A minimal implementation of the Polynomial Commitments API for EIP-4844 and EIP-7594, written in C.
While the core implementation is in C, bindings are available for various high-level languages, providing convenient wrappers around C functions. These bindings are intended to be used by Ethereum clients, to avoid re-implementation of crucial cryptographic functions.
Language | Link |
---|---|
C# | README |
Go | README |
Java | README |
Nim | README |
Node.js | README |
Python | README |
Rust | README |
The C-KZG-4844 library provides implementations of the public KZG functions that are defined in the Polynomial Commitments specification. The aim is to align these functions as closely as possible with the specification.
For EIP-4844:
blob_to_kzg_commitment
compute_kzg_proof
compute_blob_kzg_proof
verify_kzg_proof
verify_blob_kzg_proof
verify_blob_kzg_proof_batch
For EIP-7594:
compute_cells_and_kzg_proofs
recover_cells_and_kzg_proofs
verify_cell_kzg_proof_batch
This library also provides functions for loading and freeing the trusted setup, which are not defined in the specification. These functions are intended to be executed once during the initialization process. As the name suggests, the trusted setup file is considered to be trustworthy.
load_trusted_setup
load_trusted_setup_file
free_trusted_setup
All bindings are tested against the KZG reference tests, which are defined in the consensus-spec-tests repository. Additionally, a suite of unit tests for internal C functions is located here.

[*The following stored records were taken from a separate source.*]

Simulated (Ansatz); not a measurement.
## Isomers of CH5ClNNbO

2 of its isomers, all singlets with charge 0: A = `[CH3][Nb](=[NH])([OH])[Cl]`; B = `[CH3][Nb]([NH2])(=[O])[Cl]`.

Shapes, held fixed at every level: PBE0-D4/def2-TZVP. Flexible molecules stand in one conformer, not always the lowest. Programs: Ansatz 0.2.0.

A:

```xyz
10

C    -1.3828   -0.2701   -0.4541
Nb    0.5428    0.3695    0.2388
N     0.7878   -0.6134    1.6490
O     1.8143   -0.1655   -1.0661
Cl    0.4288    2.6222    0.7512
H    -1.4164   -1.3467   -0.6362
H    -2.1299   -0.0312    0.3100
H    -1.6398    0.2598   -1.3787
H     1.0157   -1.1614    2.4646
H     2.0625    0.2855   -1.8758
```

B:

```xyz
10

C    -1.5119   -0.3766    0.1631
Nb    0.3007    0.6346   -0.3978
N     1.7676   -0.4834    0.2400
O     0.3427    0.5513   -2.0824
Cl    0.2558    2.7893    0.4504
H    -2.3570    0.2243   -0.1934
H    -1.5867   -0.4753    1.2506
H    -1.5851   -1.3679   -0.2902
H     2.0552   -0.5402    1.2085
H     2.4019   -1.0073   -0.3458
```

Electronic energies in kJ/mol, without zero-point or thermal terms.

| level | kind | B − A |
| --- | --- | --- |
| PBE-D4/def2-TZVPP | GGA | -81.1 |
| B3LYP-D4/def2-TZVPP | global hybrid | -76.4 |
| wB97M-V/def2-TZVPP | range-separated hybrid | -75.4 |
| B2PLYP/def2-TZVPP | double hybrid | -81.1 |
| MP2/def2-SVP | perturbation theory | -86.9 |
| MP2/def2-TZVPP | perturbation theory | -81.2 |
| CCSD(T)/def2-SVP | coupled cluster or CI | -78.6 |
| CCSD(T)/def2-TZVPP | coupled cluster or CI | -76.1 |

The interface functions in C-KZG-4844 are single-threaded for simplicity, as
implementing multi-threading across multiple platforms can be complex. While
performance is important, these functions are already quite fast and efficient.
For instance, verify_blob_kzg_proof
is expected to finish in under 3ms on most
systems.
When processing multiple blobs, verify_blob_kzg_proof_batch
is more efficient
than calling verify_blob_kzg_proof
individually. In CI tests, verifying 64
blobs in batch is 53% faster per blob than verifying them individually. For a
single blob, verify_blob_kzg_proof_batch
calls verify_blob_kzg_proof
, and
the overhead is negligible.
C-KZG-4844 provides benchmarks in the Go bindings. It is easier to write benchmarks in a high-level language and doing benchmarks in the bindings offers a more realistic performance overview, including FFI overhead. Additionally, C-KZG-4844 is not expected to be used outside the bindings.
The source code of C-KZG-4844 was audited by Sigma
Prime in June 2023. You can find the audit
report
in the doc/audit/
directory. Notably, the audit was for commit fd24cf8
and
code introduced for EIP-7594 has not been audited yet.
The primary reason for choosing C is that blst, the BLS12-381 signature library we wanted to use, is mostly written in C. Rust was a viable alternative, but it has some disadvantages. The C toolchain is ubiquitous, and it would be somewhat awkward for all the bindings to depend on another toolchain, such as Rust. Compared to Rust, C offers a lighter memory and binary footprint. Furthermore, C serves as the de facto language for FFI, so we could not have completely avoided using C anyway.